Odds are, this World Series will be done in a hurry. That’s what the analytics say. And the people counting money in Las Vegas agree.
It’s been a dozen years since betting lines have started off so lopsided. The Astros are that good, and the Nationals are that thin.
You have a team that won 107 games and is two years removed from its last World Series title playing against a team that was 12 games under .500 in May and barely survived both the wild card game and the National League Division Series.
So why risk a week’s worth of midnight bedtimes for a potential rout?
Because this matchup has the slightest whiff of history about it. It’s not just the backdrop of Washington’s 95-year quest for a World Series title, or the Nationals’ penchant for flirting with elimination or the idea of two starting pitchers potentially dominating October. It’s all those things, and more.
Here are five storylines to keep in mind as Game 1 draws nearer.
Artistry at 99 mph
Offense sells in the regular season, no doubt about that. Fans show up early to watch batting practice, not to see pitchers warming up in the bullpen.
But come October, there is something magical about two aces trading out for out, inning for inning. It’s John Smoltz and Jack Morris throwing matching zeroes in Game 7 of 1991. Or Don Drysdale and Dave McNally in Game 4 of “66. Or Bob Feller and Johnny Sain in Game 1 of “48.
This World Series has that potential. Between them, the Astros and Nationals have six starting pitchers who had WARs (wins above replacement) of 5.0 or higher this season, according to baseballreference.com. In the last half-century, there has never been another Series with that many stars in the two rotations.
Three of the starters (Houston’s Justin Verlander and Zack Greinke, and Washington’s Max Scherzer) are likely Hall of Famers. Two others (Houston’s Gerrit Cole and Washington’s Stephen Strasburg) are former No. 1 picks with Hall of Fame potential.

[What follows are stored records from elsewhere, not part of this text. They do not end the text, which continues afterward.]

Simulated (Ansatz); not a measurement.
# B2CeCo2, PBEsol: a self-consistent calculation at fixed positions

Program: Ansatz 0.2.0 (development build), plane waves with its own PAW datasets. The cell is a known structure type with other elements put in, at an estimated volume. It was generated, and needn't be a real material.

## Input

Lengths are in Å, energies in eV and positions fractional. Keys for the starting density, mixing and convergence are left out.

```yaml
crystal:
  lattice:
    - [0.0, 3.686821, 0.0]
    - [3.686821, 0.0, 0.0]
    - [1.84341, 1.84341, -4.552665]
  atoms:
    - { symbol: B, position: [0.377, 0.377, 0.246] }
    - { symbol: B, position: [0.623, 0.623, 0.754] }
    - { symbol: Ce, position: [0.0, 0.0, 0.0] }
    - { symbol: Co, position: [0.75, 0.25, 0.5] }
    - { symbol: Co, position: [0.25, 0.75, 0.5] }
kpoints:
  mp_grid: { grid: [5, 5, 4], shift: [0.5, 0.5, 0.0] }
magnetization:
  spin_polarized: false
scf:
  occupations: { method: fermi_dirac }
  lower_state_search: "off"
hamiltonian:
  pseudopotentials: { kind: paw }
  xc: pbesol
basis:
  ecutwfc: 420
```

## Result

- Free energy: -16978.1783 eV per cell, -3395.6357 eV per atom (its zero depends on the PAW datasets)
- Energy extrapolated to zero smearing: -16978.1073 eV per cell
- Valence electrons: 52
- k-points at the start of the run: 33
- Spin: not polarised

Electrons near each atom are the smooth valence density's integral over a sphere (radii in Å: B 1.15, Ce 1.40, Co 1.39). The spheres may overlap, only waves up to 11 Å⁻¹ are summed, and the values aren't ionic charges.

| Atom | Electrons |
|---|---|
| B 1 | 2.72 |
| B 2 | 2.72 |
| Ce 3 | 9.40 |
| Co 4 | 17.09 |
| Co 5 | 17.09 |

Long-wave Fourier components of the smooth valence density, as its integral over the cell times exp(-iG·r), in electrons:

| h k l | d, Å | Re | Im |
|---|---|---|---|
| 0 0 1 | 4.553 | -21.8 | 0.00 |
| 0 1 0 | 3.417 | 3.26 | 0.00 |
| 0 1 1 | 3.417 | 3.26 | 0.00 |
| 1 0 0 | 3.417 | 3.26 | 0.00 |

Manager Dave Martinez is keenly aware that Washington’s best chance is with Scherzer and Strasburg throwing as close to nonstop as possible. Between them, they’ve already accounted for nearly 47 percent of Washington’s postseason innings through 10 games. The possibility they will be coming out of the bullpen at key moments will loom over every game.
Four wins from a legacy
The Astros have put together three consecutive 100-win seasons, a feat matched by only five other franchises in baseball history.
Win this World Series, along with their 2017 title, and Houston fans can begin preparing the argument that this is one of the most dominant teams in MLB history.
On the other hand, if the Astros fall short, they’ll look suspiciously like the 1969-1971 Orioles or the 1988-90 Athletics or the Braves of the 1990s. All of those teams won one World Series title, but are better remembered for failing to win more.
An October for the ages
Time, injuries and limited attention spans have dimmed our appreciation of Jose Altuve. From 2014-17, Houston’s second baseman was as good as any player not wearing a Mike Trout jersey. He won three batting titles, led the AL in hits all four seasons and won a couple of stolen base titles for good measure.
It’s not like the world soured on Altuve, but his numbers dipped the past two seasons and teammates such as George Springer, Alex Bregman and Yordan Alvarez began grabbing more of the headlines in Houston.
The last two weeks have changed all of that.
Cole has probably been Houston’s most important player in the postseason, but Altuve has reminded the rest of the world that he’s still in his prime. In the divisional and league championship series, Altuve has hit .349 with five home runs in 11 games, including a walk-off shot to win the pennant against the Yankees.
The greatest players always give us moments that live forever. This postseason feels like Altuve’s time.
Introductions are in order
The list of players who have hit more than 50 homers and drawn more than 150 walks before their 21st birthday is interesting.
Hall of Famer Mel Ott was the first one. And for the next 90 years, he was also the only one.
Until Juan Soto.
Washington’s left fielder, who turns 21 on Friday, has not gotten the kind of attention Aaron Judge has in New York or Ronald Acuna in Atlanta, but he’s shown a combination of power and patience that is practically unprecedented at this age.
Soto is also a bit of a flake, challenging pitchers with his antics in the batter’s box. Love him or hate him, he is impossible to ignore when he has a bat in his hands.
Something to think about in Tampa Bay
The ultimate test of a fan’s love:
Can you cheer for your team in another city?
That’s the question fans in Montreal will have to ask themselves tonight. The Expos left Montreal after the 2004 season to become the Nationals, the only franchise relocation Major League Baseball has seen in the last 45 years.
The answer seems to be:
While Montreal is eager to reacquaint itself with baseball through a partnership with the Rays, the city has never seemed to embrace the Nationals as a part of the city’s heritage. Part of that was the disgust over the way ownership allowed the franchise to wither during its final years in Montreal. Part of it was Washington’s utter lack of respect for the team’s history. The Expos had retired the jerseys of three players; Washington had used all three numbers by its second season.
Maybe there’s some lingering bitterness in Montreal. Maybe it’s simply apathy after moving on.
And maybe, one day, Tampa Bay will be able to relate.